Friday, April 25, 2008

Strengthening of Sing Dollar

Singapore's Year on Year inflation as at January 2008 was 6.6%, up from 4.4% in December 2007. (Source : http://www.mas.gov.sg/eco_research/eco_dev_ana/Inflation_Monthly.html)

While the world frets about a possible U.S. recession, global inflation has quietly climbed to historic levels, confronting policy makers with tough choices that could end up hurting the euro and lifting Asian currencies.

At a time when global growth is slowing and prices are rising, a strengthening currency can help protect consumers by increasing their buying power.
(Source : http://banderasnews.com/0802/nw-globalinflation.htm)

In recent reports, Monetary Authority of Singapore is set to strengthen Singapore Currency further and may meet exchange rate of $1.32 against US$ by year end (2008). Stronger Singapore Dollar can help lower inflation as it will cost lesser to import from other countries.

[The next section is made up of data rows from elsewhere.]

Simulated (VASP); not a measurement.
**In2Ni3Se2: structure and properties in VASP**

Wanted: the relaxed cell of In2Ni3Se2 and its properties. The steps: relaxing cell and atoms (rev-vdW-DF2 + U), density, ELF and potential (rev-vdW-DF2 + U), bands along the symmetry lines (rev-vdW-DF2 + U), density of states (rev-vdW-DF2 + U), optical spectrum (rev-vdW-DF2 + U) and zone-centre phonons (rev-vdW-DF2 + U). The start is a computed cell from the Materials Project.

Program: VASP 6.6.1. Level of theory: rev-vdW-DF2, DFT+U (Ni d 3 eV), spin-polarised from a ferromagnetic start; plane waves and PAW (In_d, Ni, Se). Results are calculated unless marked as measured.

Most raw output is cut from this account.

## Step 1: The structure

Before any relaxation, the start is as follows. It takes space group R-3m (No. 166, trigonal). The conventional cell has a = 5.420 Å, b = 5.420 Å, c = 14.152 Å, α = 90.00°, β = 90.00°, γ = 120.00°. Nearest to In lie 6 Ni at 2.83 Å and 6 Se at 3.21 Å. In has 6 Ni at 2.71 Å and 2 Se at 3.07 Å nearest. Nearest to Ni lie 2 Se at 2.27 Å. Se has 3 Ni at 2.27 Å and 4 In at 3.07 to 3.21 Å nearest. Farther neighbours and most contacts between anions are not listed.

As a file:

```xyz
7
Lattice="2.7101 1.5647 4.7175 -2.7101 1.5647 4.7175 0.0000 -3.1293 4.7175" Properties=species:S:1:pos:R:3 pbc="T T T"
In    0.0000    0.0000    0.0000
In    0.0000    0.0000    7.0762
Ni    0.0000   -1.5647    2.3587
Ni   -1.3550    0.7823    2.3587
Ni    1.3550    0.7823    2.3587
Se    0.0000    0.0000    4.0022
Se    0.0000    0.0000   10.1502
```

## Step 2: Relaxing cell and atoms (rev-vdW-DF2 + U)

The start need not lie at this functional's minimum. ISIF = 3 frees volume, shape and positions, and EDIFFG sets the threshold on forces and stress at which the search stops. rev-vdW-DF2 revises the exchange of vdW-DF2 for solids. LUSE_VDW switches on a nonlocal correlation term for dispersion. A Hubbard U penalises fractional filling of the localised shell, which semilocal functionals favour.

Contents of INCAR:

However, adjusting the currency is a double edge sword. With stronger Singapore Dollar, our exports becomes less attractive. Singapore's export are already facing competition from developing nations, where labour cost are much lower, which helped lower cost of exports.

As such, the Monetary Authority will be watchful on how far the currency appreciates in value so that we do not end up edging ourselves out of global competition.